Above all, get through school.  Even if you do decide to move, find out if you can continue your studies there without upsetting it.  That is the most important of all.
 
The issue with him being slightly non commited.  First, I would ask if he has spent any time with those in your care.(I am trying to keep within TOS - it is hard and maybe a private correspondance may be better on that issue).  It is vital that he spends time with them, else he won't be able to make an informed decision as to whether he can embrace them.  Expecting him to make a commited decision when he has had no real time as a family, would be ill advised.
 
How do you feel?  Do you really love and serve this man?  How long can you wait?
My decision was to move closer to Darcy.  That was my decision based on the best circumstances for my family, for Darcy, for work, for my ex and ultimately for me.  And I did it with hope, but not with expectations and I believe that is really the key to making a decision.  I had to sieze control of my life and make decisions before I could submit to Darcy with any real commitment - and I had to do that before Darcy could decide whether to accept me as his.
 
I would suggest you probably both have issues with her from that small paragraph you posted above.  Regardless of whether you are s-type or not, you are going to feel protective over him and anything that touches him negatively, you are going to feel as well.  There may even be a little jealousy that she may seem him, when you don't get to as often as you may want.  That is perfectly understandable.
You say he loved her very much.  My next question is would be how they split.  Was it they drifted?  Her idea?  Does he feel guilt?  Does he feel he is unable to move on with a relationship unless she does first?  Look at the reasons behind it.  I know you may not wish to go into details her on a messageboard, but I would suggest you look at the reason and if you can't post them here, feel free and able to write us on the other side.
 
I am absolutely not going to say that this situation is ultimately a lost cause.  Been there, done it, wrote the screen play.  But it is really important you keep communication open with your partner and voice your concerns without issuing an ultimatium.  Ultimatiums never work out and can only build resentment in the future when people have felt pushed into something.  You have to work out in your own head what you can deal with, the length of time you can cope with without expectations or 'must dos'.
 
Feel free to write Darcy and I privately if you want . 
the.dark.




flutteringangel -> RE: Just takes time or lost cause? (3/21/2008 4:08:07 AM)

quote:

ORIGINAL: LATEXBABY64

the problem with advice is everyone has answer to every problem you have expcept their own
life is about taking control of what you have and making the most of it
riches people will tell you they did it with hard work and a lot of know how
are hard work their know how just how it is


Have you heard of a sounding board?  There is nothing wrong or irresponsible about asking other people's opinions/experiences/thoughts, and that is all that I have done.  No decisions have been made, no life changes have occurred.  I simply posed something that has been running through my mind on a forum and asked "what do you think?"  At no time have I said I was going to rush out and do exactly what anyone on here said. 
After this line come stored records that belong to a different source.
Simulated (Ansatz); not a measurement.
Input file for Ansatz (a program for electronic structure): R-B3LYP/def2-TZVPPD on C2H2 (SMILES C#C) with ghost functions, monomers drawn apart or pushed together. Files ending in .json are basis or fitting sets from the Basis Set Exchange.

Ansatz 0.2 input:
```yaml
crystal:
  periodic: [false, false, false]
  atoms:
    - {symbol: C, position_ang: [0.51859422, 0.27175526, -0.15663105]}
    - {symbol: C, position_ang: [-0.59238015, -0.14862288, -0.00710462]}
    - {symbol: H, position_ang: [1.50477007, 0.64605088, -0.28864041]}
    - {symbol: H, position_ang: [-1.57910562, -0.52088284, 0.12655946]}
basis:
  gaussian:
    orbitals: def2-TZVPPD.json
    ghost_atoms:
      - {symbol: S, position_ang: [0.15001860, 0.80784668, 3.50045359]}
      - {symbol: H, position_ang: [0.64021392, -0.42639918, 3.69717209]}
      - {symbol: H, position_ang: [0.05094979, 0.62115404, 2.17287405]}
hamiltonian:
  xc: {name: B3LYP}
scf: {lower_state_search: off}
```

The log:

FirmhandKY -> RE: Just takes time or lost cause? (3/21/2008 3:36:11 PM)

quote:

ORIGINAL: domiguy

quote:

ORIGINAL: FirmhandKY

quote:

ORIGINAL: flutteringangel

Thanks for the idea.  I hate the idea of ultimatums, but I am about ready to try this.


If he is a Dom, the moment you give him an ultimatum, is the moment you lose him.

Firm



This is a load of crap...Sorry firmy. it is. What difference does being a Dom have to do with being given an ultimatum?


First, read .thedark's reply above.

Second, I don't know about you, but a sub giving an ultimatum to a Dom, in order to get him to do her bidding?

You don't think it makes a difference if the man is a Dom or not?

Might not make a difference if he is a simply a "dom", sure, but personally, ultimatums from anyone - but especially from one who proposes to "submit" to me - have a bad habit of backfiring, and I suspect that is true for any Dom with a shred of self-respect.

I liked suessub's response.  It accomplished the same thing, without an ultimatum.  In effect, he said "It's over.  If you don't wish it to be, then you have to take the next step."  He "forced the matter" (he didn't force his partner) by accepting responsibility himself, and not shoving it off on the other person involved.

As for the rest of her situation, and how she "ought" to resolve it, there is a whole menu of choices given in this thread.  Some I agree with, some I don't, but in the final analysis, she's going to do what her personality and character requires.

An "ultimatum" is the highest risk option.

Firm




LeatherBentOne -> RE: Just takes time or lost cause? (3/21/2008 3:54:44 PM)

quote:

ORIGINAL: flutteringangel

quote:

ORIGINAL: Justme696

If you loved some one for a long time and are hurt, then;
- you are often afraid to step in the next relation...eventhough it seems like heaven.
-often can't forget the past lover because there is so much you shared.

I would suggest you give him 2 weeks to a month..to make up his mind. This won't pressure him...because of the time...and you will get an answer.
If the answer is not satisfying to you.....I am afraid you will have to end it. (else the time limit has no use)
Aslong you accept his "non answering"...he will see no need to answer.



Thanks for the idea.  I hate the idea of ultimatums, but I am about ready to try this.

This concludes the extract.